The model was developed using AnyLogic software
This N model contains six stocks:
1) Atmospheric (gaseous) dinitrogen, N2
2) Soil Inorganic N (ammonia (NH3), ammonium (NH4) and nitrate (NO3))
Crop N, which at harvest time is split into
3) Yield N (harvested portion) and
4) Detrital N (residue returned to Soil Organic N);
5) Soil Organic N
6) Stream N
Plus, an optional flow to Riparian buffer strips.
The model contains seven flows:
- N Fixation. By this process, N flows from the atmosphere to the soil. Lightning or microbes hosted in legumes such as soybean and alfalfa transform non-reactive atmospheric N2 into reactive ammonia in air and ammonium within the Soil Inorganic N stock. This is the only natural input of N to the system. Within the soil, ammonium is converted to nitrate by the process of nitrification by microbes (not depicted in the model); nitrate is also contained in the Soil Inorganic N stock. In this model, N fertilizer additions by people are treated as an event, not a flux, but the amount of N fertilizer added is included as an input in the N budget calculations.

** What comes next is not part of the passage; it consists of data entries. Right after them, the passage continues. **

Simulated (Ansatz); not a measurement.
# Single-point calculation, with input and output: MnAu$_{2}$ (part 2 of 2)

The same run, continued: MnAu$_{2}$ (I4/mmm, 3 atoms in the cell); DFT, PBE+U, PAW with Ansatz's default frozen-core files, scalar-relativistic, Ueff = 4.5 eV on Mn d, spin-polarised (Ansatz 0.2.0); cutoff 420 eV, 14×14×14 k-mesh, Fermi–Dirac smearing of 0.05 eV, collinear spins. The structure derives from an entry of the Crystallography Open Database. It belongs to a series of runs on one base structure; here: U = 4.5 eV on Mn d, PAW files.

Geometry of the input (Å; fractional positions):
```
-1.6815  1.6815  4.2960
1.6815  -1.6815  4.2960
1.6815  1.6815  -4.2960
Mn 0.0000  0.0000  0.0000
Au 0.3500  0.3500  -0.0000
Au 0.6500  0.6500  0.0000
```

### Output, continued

- Assimilation (uptake by crops) occurs when N flows from the Soil Inorganic N stock to Crop N, mostly in the form of nitrate or ammonium.
- Crop N flows to Harvested Yield at harvest time.
- The remainder of the crop, Detrital N, flows to the Soil Organic N stock.
- Immobilization occurs when Soil Inorganic N is taken up by microbes and becomes part of the Soil Organic N stock.
- N Mineralization (= Ammonification) occurs when Soil Organic N is decomposed into Soil Inorganic N. N ‘fixed’ during N fixation can meet at least part of the crop N uptake requirement. Other crops, such as corn and oats, rely entirely on inorganic N that becomes available from N mineralization, or on fertilizer additions.
- Denitrification, also mediated by microbes, is the process by which nitrate (Soil inorganic N) is converted to nitrous oxide or to atmospheric N2. Nitrous oxide is a greenhouse gas, an air pollutant. 8) N leaching loss occurs when soil water leaches nitrates into groundwater and streams, polluting water onsite and downstream, all the way to the Gulf of Mexico.
The model contains several Management factors
- Type of cropping system
- Amount & timing of N fertilizer addition in kg/ha/yr
- Other practices, including tillage type (Tilled or No-till), Cover crops, Buffer strips
- A combination of No-till, Cover crops and Buffer strips. The model also contains a means for experimenting about climate change. To experiment, one can adjust temperature and precipitation values relative to historical means over the last 20 years.
Although not explicitly depicted, the model flows are controlled by these factors: precipitation, temperature, and crop growth stage and N fixation capacity. Climate data are from: https://mesonet.agron.iastate.edu/. Because the water cycle is so integral for N cycling, this model includes a water sub-model in which precipitation and temperature control various processes. The model is calibrated for a silty clay loam soil in a conventional agricultural system in north central Iowa from data from Russell et al. (2005, 2009).